Sunday, September 29, 2013

Saturday, September 28

Manuel 'Manucho' Mujica Lainez
With Silvina, we all go to Manucho's, to the cocktail party for Billy Whitelow. Afterwards, Borges and Peyrou come over for dinner.  The table talk concerns Manucho's home: "So many depressing knick-knacks and artifacts," etc. Afterwards we talk of cocktail parties. BORGES: "Sometimes I think I might have really enjoyed the company of the those I met at a cocktail party. But if there are ten people, there is only a tenth part of each one I get along with; if there are fifty, only a fiftieth part. I leave these cocktail parties disappointed, as if I had been spat out. I used to like them, but now I'm too old to see so many people."

When I get up from the table, Silvina and Borges are arguing bitterly. Silvina, backed up by Peyrou, insists that writers must be payed better. Borges says no: "There's already more literature than the world can read. Why stimulate this excess? People need food, clothing, furniture---but not more poems. Generous pay only stimulates bad literature. I prefer the approach of the Jews, who are required to learn a trade---carpenter, blacksmith, whatever it may be---and if you have something to say, write."
BIOY: "I'm not so sure about what you're saying. Decent pay has allowed England to have a practical literature, with barely any self-indulgence; and renumeration in glory, as it is styled here, is probably the reason there are the type of books here among us that satisfy not a single one of the their readers and that serve only as milestones in the careers of their authors."
BORGES: "In all likelihood, no self-indulgent literature could originate in England."
Manuel Peyrou, Silvina Ocampo, JLB
Afterward, I find out that Peyrou, very fed up with Borges, remarked: "Because he's never had to earn a living, because he's so selfish, he maintains these foolish ideas."
Silvina is sorry to have started the argument.

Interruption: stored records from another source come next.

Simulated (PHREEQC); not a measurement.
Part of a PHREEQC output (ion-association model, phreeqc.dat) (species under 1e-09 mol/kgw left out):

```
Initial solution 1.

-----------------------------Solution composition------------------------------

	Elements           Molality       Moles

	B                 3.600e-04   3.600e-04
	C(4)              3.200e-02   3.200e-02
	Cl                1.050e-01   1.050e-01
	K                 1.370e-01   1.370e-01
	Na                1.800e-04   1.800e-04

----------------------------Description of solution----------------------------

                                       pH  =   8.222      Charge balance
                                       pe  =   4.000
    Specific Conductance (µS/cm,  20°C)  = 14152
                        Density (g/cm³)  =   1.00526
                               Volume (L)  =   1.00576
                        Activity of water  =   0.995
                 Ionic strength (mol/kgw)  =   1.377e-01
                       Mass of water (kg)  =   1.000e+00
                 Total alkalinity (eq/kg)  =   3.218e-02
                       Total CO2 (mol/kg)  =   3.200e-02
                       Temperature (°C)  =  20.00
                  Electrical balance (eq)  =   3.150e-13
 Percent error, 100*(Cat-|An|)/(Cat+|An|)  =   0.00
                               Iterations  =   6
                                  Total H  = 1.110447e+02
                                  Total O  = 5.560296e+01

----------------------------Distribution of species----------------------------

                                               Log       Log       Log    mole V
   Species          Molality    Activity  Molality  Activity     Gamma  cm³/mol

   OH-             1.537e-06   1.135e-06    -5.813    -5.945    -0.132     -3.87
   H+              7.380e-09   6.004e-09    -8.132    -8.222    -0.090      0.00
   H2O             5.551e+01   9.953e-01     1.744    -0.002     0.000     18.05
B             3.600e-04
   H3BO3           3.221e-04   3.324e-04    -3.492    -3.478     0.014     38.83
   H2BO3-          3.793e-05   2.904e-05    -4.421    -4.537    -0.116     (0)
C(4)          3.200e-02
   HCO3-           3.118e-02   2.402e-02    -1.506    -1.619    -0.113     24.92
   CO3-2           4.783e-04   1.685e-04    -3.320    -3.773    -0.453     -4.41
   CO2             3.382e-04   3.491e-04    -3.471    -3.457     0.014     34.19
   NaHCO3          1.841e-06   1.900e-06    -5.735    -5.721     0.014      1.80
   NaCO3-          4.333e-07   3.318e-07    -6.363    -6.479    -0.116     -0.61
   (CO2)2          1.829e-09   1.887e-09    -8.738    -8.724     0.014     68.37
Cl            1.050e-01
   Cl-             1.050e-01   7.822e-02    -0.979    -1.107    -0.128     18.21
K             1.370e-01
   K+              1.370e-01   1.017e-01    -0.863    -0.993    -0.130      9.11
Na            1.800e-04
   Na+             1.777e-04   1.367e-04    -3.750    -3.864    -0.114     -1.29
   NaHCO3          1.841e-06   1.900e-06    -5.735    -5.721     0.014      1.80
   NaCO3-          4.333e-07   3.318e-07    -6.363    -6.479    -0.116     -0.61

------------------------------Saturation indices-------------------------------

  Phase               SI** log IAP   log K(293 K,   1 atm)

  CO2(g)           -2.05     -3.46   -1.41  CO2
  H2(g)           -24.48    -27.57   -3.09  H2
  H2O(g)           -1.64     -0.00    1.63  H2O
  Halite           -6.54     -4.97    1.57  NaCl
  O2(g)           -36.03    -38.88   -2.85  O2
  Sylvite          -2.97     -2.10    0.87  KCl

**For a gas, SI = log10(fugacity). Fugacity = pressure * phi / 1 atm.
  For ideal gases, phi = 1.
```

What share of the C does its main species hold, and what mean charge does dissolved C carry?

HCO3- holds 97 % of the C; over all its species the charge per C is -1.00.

Talking later of committed literature, I tell him I always forget the meaning of the expression, confusing it with what's practiced in the Soviet Union. BORGES: "No, committed literature supposes the freedom of its author; the freedom to defend always a political party, a religion. Now in the Soviet Union, there is complete freedom to enlist in one party, but none in any other. No one writes committed literature in favor of the plutocracy. Perhaps, indeed yes, it's done in favor of catholicism....If I were a christian, I would be a protestant. No Church of England; Presbyterian, Church of Scotland, a church without bishops, rather abstract." Peyrou and Silvina ask Livio if there's much committed literature associated with the Left in Italy. "All of it," he answers, "Every one has reserved a seat, as if tomorrow communism arrives."